1.
To understand the answer to your first question, we first need to understand what mutual information is and how it is different from conditional mutual information.
For random variables $X$ and $Y$ with distributions $P_{X}$ and $P_{Y}$ respectively, mutual information $I(X; Y)$ is a measure of independence between $P_{X}$ and $P_{Y}$, defined as the KL-divergence between the joint distribution $P_{(X, Y)}$ and the product of marginals $P_{X} \otimes P_{Y}$ as follows:
$$
I(X; Y) = D_{KL}(P_{(X, Y)} || P_{X} \otimes P_{Y}).
$$
If $P_{(X, Y)} = P_{X} \otimes P_{Y}$ then then $X$ and $Y$ are independent and hence $I(X; Y) = 0$ and the same goes from the other direction. In other words, $I(X; Y)$ measures the amount of information about $X$ we get after observing $Y$ and vice-versa.
Now let $Z$ be some other random variable with distribution $P_{Z}$. Suppose we have observed $Z = z$. Conditionally on this new information, the mutual information between $X$ and $Y$ may have changed. For example, if $Z = (X, Y)$, then observing $X$ does not provide any new information about $Y$, since all of it is already contained in the random variable $Z$.
To account for this new information, we can compute a refined measure of independence between the distributions of $X$ and $Y$. In particular, we can let $P_{X \mid Z=z}$ and $P_{Y \mid Z = z}$ denote the distribution of $X$ and $Y$ conditionally on $Z = z$ and let
$$
I(X;Y \mid Z = z) = D_{KL}(P_{(X, Y) \mid Z = z} || P_{X \mid Z=z} \otimes P_{Y \mid Z=z}).
$$
With the above notation at hand, we can now say what the difference between
$I(X;Y \mid Z)$ and $I(X;Y \mid Z = z)$ is.

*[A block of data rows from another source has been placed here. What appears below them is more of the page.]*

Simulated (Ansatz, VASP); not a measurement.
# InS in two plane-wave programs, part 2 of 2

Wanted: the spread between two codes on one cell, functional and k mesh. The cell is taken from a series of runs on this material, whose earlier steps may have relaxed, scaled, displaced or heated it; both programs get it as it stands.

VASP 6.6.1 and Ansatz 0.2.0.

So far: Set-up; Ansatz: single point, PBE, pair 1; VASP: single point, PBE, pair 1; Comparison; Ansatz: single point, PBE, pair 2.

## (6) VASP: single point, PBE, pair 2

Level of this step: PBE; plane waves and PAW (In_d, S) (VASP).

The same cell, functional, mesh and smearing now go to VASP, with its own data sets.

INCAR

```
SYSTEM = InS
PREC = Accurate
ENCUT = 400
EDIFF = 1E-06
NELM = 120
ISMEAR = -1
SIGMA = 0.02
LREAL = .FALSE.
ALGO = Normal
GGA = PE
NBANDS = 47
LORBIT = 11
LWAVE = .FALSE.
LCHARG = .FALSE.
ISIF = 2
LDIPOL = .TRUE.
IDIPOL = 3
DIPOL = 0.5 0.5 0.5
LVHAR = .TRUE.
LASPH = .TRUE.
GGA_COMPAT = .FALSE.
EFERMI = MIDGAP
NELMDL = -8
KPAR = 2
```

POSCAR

The former is formally a random-variable, while the latter is a number. The conditional mutual information is defined to be the expected value of $I(X;Y \mid Z)$ -- that is, what is the average measure of independence between $X$ and $Y$ after observing $Z$, which is typically denoted by the following rather unfortunate, overloaded notation:
$$
I(X;Y\mid Z) = \mathbb{E}_{z \sim P_{Z}} I(X;Y \mid Z = z).
$$
2.
Using the above notation $Z = \mathbf{H}$, hence the expectation is taken with respect to $\mathbf{H} \sim P_{\mathbf{H}}$. That is, the design matrix $\mathbf{H}$ is assumed to be random and follows distribution $P_{\mathbf{H}}$.
3.
$I(\mathbf{x}; \mathbf{y})$ and $I(\mathbf{x}; (\mathbf{y}, \mathbf{H}))$ have very different meanings! To appreciate the difference, consider a setting where $r = t$ and suppose that $\mathbf{H}$ is always invertible (that is, $P_{\mathbf{H}}$ is supported on a set of invertible square $t \times t$ matrices). Further, let the additive noise term $\mathbf{n}$ be always $0$. Then
\begin{align}
\tag{*}
\mathbf{y} &= \mathbf{Hx},\\
\mathbf{x} &= \mathbf{H^{-1}y}.
\end{align}
Hence, using the formulas you wrote down we have
$$
I(\mathbf{x}, (\mathbf{y}, \mathbf{H}))
= I(\mathbf{x}, \mathbf{y} \mid \mathbf{H})
$$
which means that $I(\mathbf{x}, (\mathbf{y}, \mathbf{H}))$ is large, because knowing $\mathbf{H}$ and one of $\mathbf{x}, \mathbf{y}$ the other one can be computed exactly using Equation (*) above.
On the other hand,
$$I(\mathbf{x};\mathbf{y})$$
is going to be small, because without the knowledge of $\mathbf{H}$, $\mathbf{x}$ says nothing about $\mathbf{y}$ and vice-versa.